Industry change incentive to move

The Republic plans to find a new home in Columbus as it continues to grow into a more diverse media company.

Rayanna Corp., a local company established by the Brown-Marshall family of Columbus, owns the building at 333 Second St. that has housed the daily newspaper since 1971 and intends to sell it.

The newspaper is looking for an existing building in the city of Columbus to be its new home and anticipates moving by the end of the year.

A new location signals a commitment “to stay ahead of changes in the media industry and offer readers news on many platforms — online, through social media and through print — and make sure we deliver complete marketing solutions so businesses can reach audiences on all those platforms,” said Jeremy Halbreich, chairman and CEO of AIM Media Indiana, the owner of The Republic.

When AIM Media purchased The Republic four months ago, it opted not to purchase the building in downtown Columbus. Instead, AIM Media is looking to the future and for a flexible workspace more suited to the technologies and systems needed for a new generation of media companies, Halbreich said.

When Chicago architect Myron Goldsmith of Skidmore, Owings & Merrill designed the one-story structure in the early 1970s, it was based on the production of a newspaper nearly 45 years ago.

The printing press was the centerpiece of the glass structure. Materials generated by the editorial and advertising departments followed direct paths through the editing, copy setting, page creation and plate-making area to the press and from there to the circulation department, according to a history of the building. Newsprint even was stored in the building.

The press was removed from the building in 1998, and the newspaper company started reshaping itself by developing magazines and specialty publications and creating a robust online and digital presence.

Now, driven by technology, news and information gathered by newspapers are produced and delivered in new ways and in new forms.

How readers get their news has changed dramatically and those changes have transformed the operation and structure of The Republic and most news organizations, said Chuck Wells, vice president and publisher of The Republic.

More readers are getting news digitally, on their smartphones and tablets. For example, in the past month, nearly 60 percent of The Republic’s digital audience used mobile devices to access the news.

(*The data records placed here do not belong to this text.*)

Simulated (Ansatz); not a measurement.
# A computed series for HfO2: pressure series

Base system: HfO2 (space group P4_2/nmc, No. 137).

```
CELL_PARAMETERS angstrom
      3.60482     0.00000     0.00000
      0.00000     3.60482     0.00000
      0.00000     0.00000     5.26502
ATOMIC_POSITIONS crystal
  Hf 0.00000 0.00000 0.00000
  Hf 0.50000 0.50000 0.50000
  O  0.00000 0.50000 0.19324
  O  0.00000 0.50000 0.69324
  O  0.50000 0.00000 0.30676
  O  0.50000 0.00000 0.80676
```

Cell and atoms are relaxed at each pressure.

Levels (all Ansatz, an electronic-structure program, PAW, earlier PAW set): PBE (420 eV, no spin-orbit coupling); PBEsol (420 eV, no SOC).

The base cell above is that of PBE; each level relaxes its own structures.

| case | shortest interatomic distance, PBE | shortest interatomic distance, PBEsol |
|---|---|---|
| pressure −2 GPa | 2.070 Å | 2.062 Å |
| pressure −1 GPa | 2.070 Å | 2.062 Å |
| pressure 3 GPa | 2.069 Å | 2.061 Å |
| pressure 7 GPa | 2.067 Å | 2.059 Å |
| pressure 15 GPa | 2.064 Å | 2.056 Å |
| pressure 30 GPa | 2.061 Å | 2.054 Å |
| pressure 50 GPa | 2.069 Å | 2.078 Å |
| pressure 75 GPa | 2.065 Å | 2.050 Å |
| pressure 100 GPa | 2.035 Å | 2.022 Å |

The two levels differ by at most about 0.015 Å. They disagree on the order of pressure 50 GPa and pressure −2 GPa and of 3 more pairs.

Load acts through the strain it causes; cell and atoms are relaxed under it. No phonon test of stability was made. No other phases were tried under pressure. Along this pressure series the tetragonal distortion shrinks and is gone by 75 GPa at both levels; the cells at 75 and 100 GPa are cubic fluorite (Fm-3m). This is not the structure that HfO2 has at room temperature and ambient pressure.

With technology, newspaper reporters and other staff members do not need to be tied to a large physical building to report and get the news to readers. Stories, videos and photos can be uploaded to the Web and social media sites with a smartphone, and pages are designed electronically as well.

And news planning is no longer solely based on when the paper is delivered to readers. Instead, newsrooms are innovating and getting stories to readers in new ways and at all times of the day.

Advertising and marketing operations have been restructured, too, Wells said.

At The Republic, the goal is to connect advertisers with their desired audiences regardless of platform, Wells said.

With technology, “we have more tools at our disposal to make that happen,” he said. “We are expanding our digital offerings and investing in technology.”

“At the same time, we remain committed to print. Print is our franchise and is incredibly important to us and will always be. We are strong and highly effective on all platforms,” Wells said.

Many newspaper companies across the nation have realized the need for new physical spaces as they implement new structures and work processes to be responsive to readers and the digital environment.

The Daily Journal, an AIM Media newspaper covering Johnson County, moved to a more modern and efficient space two years ago. The Washington Post, The Des Moines Register, Minneapolis Star Tribune and other papers also have new, more efficient facilities.